The combination of the mentioned physical properties resulted in the development of highly efficient foam control agents and drainage aids.

These organomodified siloxanes are modified polydimethyl siloxanes that make them compatible with, or soluble in, aqueous and/or organic systems. This was achieved by incorporating various organic moieties. Furthermore, this type of modification makes it possible to produce specific physicochemical interactions or chemical reactivity with, or in, a substrate phase. In addition to their pronounced surfactant properties in aqueous and organic systems, these organomodified siloxanes are primarily characterized by their multi -functionality. These products reduce surface tension much more than organic surfactants.

The general chemical structure of these organomodified siloxanes is shown below:

Polydimethyl siloxane Viscosity: 50 - 100,000cps

Bowater fig a

Bowater fig b

Based on the results of the laboratory evaluations, the mill proceeded to evaluate the programme in the first quarter 2003. Before starting the evaluation, a Buckman Transition Workshop took place with the people involved in the process. The mill defined their requirements and success criteria. A joint trial protocol and action plan was formulated prior to start-up.

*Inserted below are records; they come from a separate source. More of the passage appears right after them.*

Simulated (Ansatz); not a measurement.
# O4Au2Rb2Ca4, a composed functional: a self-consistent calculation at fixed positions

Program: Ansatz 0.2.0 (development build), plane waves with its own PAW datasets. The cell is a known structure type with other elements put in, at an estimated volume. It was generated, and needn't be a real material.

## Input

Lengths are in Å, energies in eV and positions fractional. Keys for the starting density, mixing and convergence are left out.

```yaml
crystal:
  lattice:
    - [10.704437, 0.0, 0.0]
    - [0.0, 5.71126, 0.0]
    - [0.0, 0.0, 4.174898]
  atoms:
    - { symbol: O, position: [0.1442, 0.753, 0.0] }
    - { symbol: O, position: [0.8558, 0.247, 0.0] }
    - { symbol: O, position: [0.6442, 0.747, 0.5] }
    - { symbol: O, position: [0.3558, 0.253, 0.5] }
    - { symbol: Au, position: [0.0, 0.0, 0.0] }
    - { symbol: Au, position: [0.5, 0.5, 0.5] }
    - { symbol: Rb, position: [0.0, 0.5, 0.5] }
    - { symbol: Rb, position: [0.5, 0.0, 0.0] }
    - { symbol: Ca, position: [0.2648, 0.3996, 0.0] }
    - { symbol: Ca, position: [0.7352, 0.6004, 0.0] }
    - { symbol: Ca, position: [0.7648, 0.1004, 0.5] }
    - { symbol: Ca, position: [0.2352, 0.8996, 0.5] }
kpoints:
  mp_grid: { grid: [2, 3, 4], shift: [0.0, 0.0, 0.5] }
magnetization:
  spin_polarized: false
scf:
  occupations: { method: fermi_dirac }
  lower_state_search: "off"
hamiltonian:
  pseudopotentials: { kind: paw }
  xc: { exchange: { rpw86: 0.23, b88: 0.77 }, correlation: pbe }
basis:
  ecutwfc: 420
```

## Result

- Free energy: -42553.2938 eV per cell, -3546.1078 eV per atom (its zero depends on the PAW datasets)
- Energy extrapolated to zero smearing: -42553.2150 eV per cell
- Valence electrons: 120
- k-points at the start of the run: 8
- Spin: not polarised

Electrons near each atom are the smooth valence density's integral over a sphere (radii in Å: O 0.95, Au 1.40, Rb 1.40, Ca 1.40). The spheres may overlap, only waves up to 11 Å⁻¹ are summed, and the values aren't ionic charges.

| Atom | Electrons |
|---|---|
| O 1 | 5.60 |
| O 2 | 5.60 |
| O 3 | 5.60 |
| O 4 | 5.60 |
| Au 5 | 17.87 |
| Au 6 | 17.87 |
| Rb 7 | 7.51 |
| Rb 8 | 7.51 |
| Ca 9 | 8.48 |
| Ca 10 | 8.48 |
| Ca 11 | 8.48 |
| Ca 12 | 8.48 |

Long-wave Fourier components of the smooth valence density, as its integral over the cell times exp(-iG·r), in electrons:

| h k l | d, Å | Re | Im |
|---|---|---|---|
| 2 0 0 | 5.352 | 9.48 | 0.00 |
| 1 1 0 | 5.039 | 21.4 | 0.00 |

Defoamer Evaluations and Results

The Bowater Mill in Thunder Bay has two fibrelines. The B fibreline has a Kamyr Digester followed by a pressure diffuser, 2-stage atmospheric diffuser and 2 high-submergence Ingersol Rand vacuum washers. This fibreline swings from hardwood to softwood production. The A fibreline also has a Kamyr Digester followed by a pressure diffuser and 2 Canron rotary vacuum washers. After screening, the pulp is further washed on a Sherbrooke decker. It was on this line where several excursions of high dirt off-quality pulp were experienced in late 2002. The dirt was confirmed to be mainly defoamer components that originated from build-ups in the cleaning system after the bleach plant. Only softwood is made on this line. After boiling out the A-side cleaner cones in early 2003, the Mill ran trials using siloxane defoamers from two different suppliers. The Mill was aware that the oil-based defoamers were favoured in high temperature applications and that the water-based emulsions had a shorter active life for defoaming. Nonetheless, each supplier had free reign to select defoamer addition points and work with the process operators over a 2- week time frame. The trial criterion for success included:

  • the ability of the defoamer to be used on both fibre lines whether on hardwood or softwood
  • a measured reduction in defoamer carryover to the A-side cleaning system
  • a reduction in overall defoamer costs .

The conversion on both fibrelines to the New Siloxane Technology despite a variety of particularly harsh process conditions underwent successfully. Although different addition points were tried, the previously established feed points used for the oil-based defoamer proved to be the best. Criterion 1 had been met.

The main area of focus was the A-screen room (A decker) defoamer use since this fibre-line was the one which experienced the frequent off-quality pulp due to defoamer dirt. The defoamer usage reductions on the critical A-line were 35 - 40% and the A-screen room defoamer use, closest to the bleach plant, was reduced 40 - 50%. The B-side reduction on hardwood runs was almost 50% and little reduction was seen on softwood runs due to the short time span available during the trials. The initial reductions were encouraging and indicated further reductions were possible.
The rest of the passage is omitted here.